Rather than considering the changing demographics of the United States, Michael Needham, chief executive of Heritage Action, an arm of the conservative Washington think tank, declared another war. “We are in a war. We’re in a war to save this nation,” Needham said.

The most popular excuse for the president’s victory is Superstorm Sandy, which probably lost him about 800,000 votes. Redstate has another 30 excuses, some of which are so crazy that the blog almost looks like a parody.

Two examples of the GOP narrow vision stand out. Yesterday I wrote about the House election of the Michigan reindeer farmer, Kerry Bentivolio,  although his brother says that the man is outright crazy. Bentivolio defeated Syed Taj, a name that some might consider foreign. Yet Bentivolio lost to David Curson in a special election to replace Thaddeus Cotter for the next two months. Therefore David Curson is a Michigan representative until the beginning of January 3 when Bentivolio takes over.

As Daily Kos explained the equation:  “completely unknown Dem with Anglo name > demonstrably crazy Republican > Dem with strong resume but poor campaign skills and furrn’r name. Could someone with Syed Taj’s resume, but named, say, Jay Teds, have won the full two-year term?”

Another peculiar vote comes from Alabama where voters passed ten out of eleven amendments. The one failure, which also failed six years ago, was a bill to delete remaining “Jim Crow” provisions from the state’s 1901 constitution, including the removal of the term “colored children” from the Constitution, deleting the mandate for poll taxes before blacks can vote, and mandating that all children in the state should have an equal education. Sixty percent of voters rejected this amendment, about the same percentage of people who voted for Romney.

Leader of the narrow, Rush Limbaugh, is still getting his audience through such outrageous statements as women voting for President Obama although ‘he treats them like vaginas.”

Any faint compromise from the GOP is fading. House Speaker John Boehner said that while tax hikes for the wealthy are unacceptable but did offer up Romney’s tax plan. House Majority Leader Eric Cantor (R-VA) is threatening to maintain the current debt ceiling agreement if there aren’t deep cuts to the safety net. He also insists that Obamacare be on the table during negotiations.
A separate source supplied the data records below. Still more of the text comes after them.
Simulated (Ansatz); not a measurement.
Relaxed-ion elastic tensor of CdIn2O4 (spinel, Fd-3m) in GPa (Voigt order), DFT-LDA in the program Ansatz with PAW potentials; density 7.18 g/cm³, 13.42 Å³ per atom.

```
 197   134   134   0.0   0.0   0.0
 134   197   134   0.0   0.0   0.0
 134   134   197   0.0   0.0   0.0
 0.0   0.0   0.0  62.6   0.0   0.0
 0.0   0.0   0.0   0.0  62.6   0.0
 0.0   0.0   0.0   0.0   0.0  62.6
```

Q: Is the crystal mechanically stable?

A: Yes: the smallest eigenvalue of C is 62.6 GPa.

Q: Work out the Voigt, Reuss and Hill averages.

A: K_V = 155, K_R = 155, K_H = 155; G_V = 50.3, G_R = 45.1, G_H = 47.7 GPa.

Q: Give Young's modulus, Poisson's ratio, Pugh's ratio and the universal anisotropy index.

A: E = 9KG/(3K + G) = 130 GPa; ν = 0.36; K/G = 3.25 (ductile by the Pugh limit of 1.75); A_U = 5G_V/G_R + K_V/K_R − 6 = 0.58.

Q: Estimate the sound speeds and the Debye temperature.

Senate Minority Leader Mitch McConnell (R-KY) has been silent since his message to President Obama immediately after the president won the majority of the popular vote and the electoral vote. McConnell basically stated that he hoped the president had learned to do what the Republicans want because the president’s election was a mandate to follow GOP wishes.

The truth of the “mandate,” if there is any, is that a majority of the Senate is Democratic, the president won with a majority of the popular vote, and a majority of voters supported Democratic representatives although the GOP gerrymandering doesn’t show this to the casual observer.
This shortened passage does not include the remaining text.